Iraqi immigrant Shabilla named Fan of the Match

As anyone who has ever attended a Nashville SC match in person can attest, it’s customary for the club to recognize an outstanding performance on the pitch with the Man of the Match award. It is in this spirit that the Nashville Soccer Supporters Trust will select a Fan of the Match following each home date to recognize the breadth of the incredible supporters that come out to each NSC match and help will the team to victory week in and week out.

Few Nashville SC fans have seen the power of soccer first hand like Valair Shabilla. A native of Baghdad, Iraq, the Middle Tennessee State University graduate has found a home in Nashville and as well as a second family in the supporters’ end at First Tennessee Park, and after Tuesday night’s 4-0 win over Richmond, he was named Fan of the Match.

Shabilla, who fled Baghdad with his family during the Iraq War, vividly recalls the magical run by the Iraq national football team to the 2007 Asian Cup, which marked the first-ever major trophy for the Lions of Mesopotamia.

“In Iraq, soccer is such a big part of the community to the point that I can’t even describe it,” Shabilla explained. “A lot of people don’t know this, but the day that they played in the final, a lot of the violence pretty much stopped. Everybody sat down to watch the final. Everything stopped. Just seeing everybody get together over soccer in Iraq was just an eye-opening moment for me. That’s when I saw what this sport can mean.”

Shabilla’s time in his native country came to an end at the age of 12 as his family moved to Beirut as refugees and sought asylum in the United States.

“We moved to Lebanon, and I don’t mean Lebanon, Tennessee,” Shabilla said. “We were there for a couple of years, and we ended up in Nashville because of my aunt, who had already been in America for 20 years. She moved to Nashville and said there was more opportunity here, and then we came here in 2009, which was my freshman year of high school.”

Shabilla made a habit of attending his high school’s soccer games, but gradually fell away from the sport stateside as he moved on to college. However, he continued to be a fan overall, following Arsenal in the Premier League and checking in regularly to see how some of his favorite players were doing in MLS, including international superstars Thierry Henry and Kaka as well as Iraqi national team standout Justin Meram.

With his graduation and the ensuing announcement of professional soccer in Nashville, Shabilla was re-engaged with his adopted hometown and he’s been a regular at matches ever since.

“If there’s local soccer, I’m going to watch it,” Shabilla said. “It’s local and professional. I’m in. I’m watching, and while I think I would still be here if I didn’t know the Roadies, these people have become my family. I hang out with them just as much as I do with my best friends.”

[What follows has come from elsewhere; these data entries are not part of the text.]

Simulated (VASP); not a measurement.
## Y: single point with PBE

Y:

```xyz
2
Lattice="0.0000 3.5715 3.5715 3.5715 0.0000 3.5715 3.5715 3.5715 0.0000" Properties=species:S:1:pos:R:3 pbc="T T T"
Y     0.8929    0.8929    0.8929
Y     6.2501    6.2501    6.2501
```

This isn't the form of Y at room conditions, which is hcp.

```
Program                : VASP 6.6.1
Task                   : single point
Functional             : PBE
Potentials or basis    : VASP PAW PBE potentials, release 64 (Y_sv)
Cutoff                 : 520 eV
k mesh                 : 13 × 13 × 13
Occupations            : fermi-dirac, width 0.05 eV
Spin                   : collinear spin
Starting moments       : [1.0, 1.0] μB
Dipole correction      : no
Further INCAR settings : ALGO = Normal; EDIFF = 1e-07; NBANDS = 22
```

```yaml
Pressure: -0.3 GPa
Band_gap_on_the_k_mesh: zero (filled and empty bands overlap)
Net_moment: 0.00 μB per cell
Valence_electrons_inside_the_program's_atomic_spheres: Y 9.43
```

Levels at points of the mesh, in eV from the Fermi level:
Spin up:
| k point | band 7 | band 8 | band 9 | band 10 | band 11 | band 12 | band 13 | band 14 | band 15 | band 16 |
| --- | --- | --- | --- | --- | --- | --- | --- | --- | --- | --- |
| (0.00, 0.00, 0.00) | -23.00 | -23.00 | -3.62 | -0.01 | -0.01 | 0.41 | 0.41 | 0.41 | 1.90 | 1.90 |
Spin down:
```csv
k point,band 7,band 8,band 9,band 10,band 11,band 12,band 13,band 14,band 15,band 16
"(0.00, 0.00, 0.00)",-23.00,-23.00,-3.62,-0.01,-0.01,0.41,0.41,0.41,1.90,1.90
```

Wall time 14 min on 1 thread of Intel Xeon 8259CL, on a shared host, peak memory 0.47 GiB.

Shabilla, who is heavily involved with the Roadies’ Soccer for the Nations initiative, is also proud of the welcoming atmosphere of NSC fans as well as of the Nashville community as a whole, and he’s looking forward to being a part of the growth of both going forward.

“I think a lot of people who aren’t here don’t know that Nashville is a very, very diverse city,” Shabilla said. “I think people expect to hear bad things when I tell them that I’m from Iraq and live in Tennessee, but it’s not. It’s amazing seeing everybody get together. I think that at one point at John Overton High School, we had something like 99 or 100 different nationalities pass through that school. I’m very happy to say that in the nine years that I’ve lived in America and in Middle Tennessee, that I’ve have way more positive interactions than negative ones.”